Further examples of Mark Elf's errors can be seen in his comment to this thread (02 June, 2011 13:04) where he says that the State of Israel is a state based on "colonial settlement." He clearly does not know the difference between colonisation and colonial settlement. As an example, Jews who moved to State of Israel included those who survived the Holocaust in countries such as Poland, hardly a colonial power, and those who moved there from countries such Iraq or Yemen, again, in this context, not colonial immigration. The Jews did not settle there there as a result of great power who wanted to extract the natural resources of the country back to the home country and doing so with the use of cheap labour from that country - the traditional colonial model. And so the list goes on with his errors.
But Mark Elf is not one to let the truth get in the way of a good story. In fact, he is against the truth and that is why in the past he regularly banned people from his blog - including those who informed him of his errors.I assume he still bans people from his decrepit blog. I do not know and I do not care if he does.
Colonialism involves economic exploitation of a land. That is not what Zionism was about. What Zionism was about was creating a homeland for the Jewish people. Your argument that the Zionists intended ethnic cleansing is a fallacy. You have not backed it up with evidence as you have not got any. On the basis of your own rule, you would have yourself banned as you are making unsubstantiated allegations.
I'll now delete the rest of those two comments, not because I think they are particularly offensive, but as a warning for people to ease off on personalisation.
but my question (to the world, in general; and to "the Left," including the "student Left") is: why is Chomsky taken seriously by so many? why is he considered a major thinker?
why is he not relegated to the margins, as a crank?
(even a vile crank?)
why is he more (a lot more) than, say, Justin Raimondo?
why is he more than Ayn Rand?
"chomsky" is one of the most flamingly huge search words in all of google.
his books sell like hot-cakes.
every "student" knows his name, and believes that he "speaks truth to power."
who keeps the fire under Chomsky?
Hugo Chavez? Rage Against the Machine? Verso Press? The Nation? Amy Goodman?
is Chomsky the Left's crazy uncle?
please explain, if you can.
could come up with this analysis. "
I don't understand why you are gob-smacked. Any non-Zionist who criticizes Israel without:
- relying on lies, rumours, slander
- using a double standard, one for Israel, another for the rest of the world
- scrutinizing Israel's behaviour through a magnifying glass while ignoring the other side's provocations
- expressing mandatory contempt and suspicion for Israelis or their supporters
is, as per definition, a Zionist.
It is so according to Levi. And I agree with him. Because anyone who provides constructive criticism which is genuinely concerned with peace, and respectively, Israeli and Palestinian self-determination, statehood and safety, cannot but be a Zionist. I take my education in this matter from reading, among other sources, Levi's blog and Angry Arab blog both of which share a very broad definition of what "Zionist" means. It is basically: if you are not with Palestinian positions 100%, you are against Palestinians 100%, and that, in effect, makes you a flaming Zionist.
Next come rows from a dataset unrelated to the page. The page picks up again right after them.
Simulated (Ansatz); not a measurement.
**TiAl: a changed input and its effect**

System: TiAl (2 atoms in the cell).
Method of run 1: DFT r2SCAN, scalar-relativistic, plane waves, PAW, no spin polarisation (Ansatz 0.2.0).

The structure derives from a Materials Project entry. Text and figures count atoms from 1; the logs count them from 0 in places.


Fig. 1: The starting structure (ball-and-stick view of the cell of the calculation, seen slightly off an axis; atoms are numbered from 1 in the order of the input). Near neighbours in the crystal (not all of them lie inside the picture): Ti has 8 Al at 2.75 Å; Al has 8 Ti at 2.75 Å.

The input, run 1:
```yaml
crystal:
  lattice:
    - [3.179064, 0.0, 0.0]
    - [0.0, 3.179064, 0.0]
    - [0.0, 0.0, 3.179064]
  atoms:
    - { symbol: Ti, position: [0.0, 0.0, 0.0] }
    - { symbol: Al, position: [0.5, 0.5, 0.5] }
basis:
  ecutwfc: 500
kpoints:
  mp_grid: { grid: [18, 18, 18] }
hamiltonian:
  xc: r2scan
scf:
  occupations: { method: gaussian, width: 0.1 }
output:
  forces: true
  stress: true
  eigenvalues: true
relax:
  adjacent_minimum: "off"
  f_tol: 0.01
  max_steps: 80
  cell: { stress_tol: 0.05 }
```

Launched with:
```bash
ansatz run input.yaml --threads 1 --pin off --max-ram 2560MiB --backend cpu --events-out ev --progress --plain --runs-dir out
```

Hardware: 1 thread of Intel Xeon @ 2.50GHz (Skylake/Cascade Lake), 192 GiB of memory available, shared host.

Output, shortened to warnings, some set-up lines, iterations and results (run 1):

Come on Noga, in what other sphere would you let yourself be defined by an Angry Elf?
In the last ten years, however, the rate at which others have described me as a Zionist and the accelerated mutation of the word "Zionist" both to cover anyone who refuses the twisted worldview which has increasingly characterised anti-Zionism and as a euphemism for (non-exceptional) Jews - have led me towards, at the very least, leaning more to the pro than the anti and, at times, to consider that maybe taking on the name is the honourable step, and I am more and more inclined to agree with Noga.
One major caveat: "It is basically: if you are not with Palestinian positions 100%, you are against Palestinians 100%, and that, in effect, makes you a flaming Zionist." I don't think that most of today's non-Palestinian anti-Zionists are actually with the Palestinian positions. I don't think they (most of them) really care that much about Palestinians.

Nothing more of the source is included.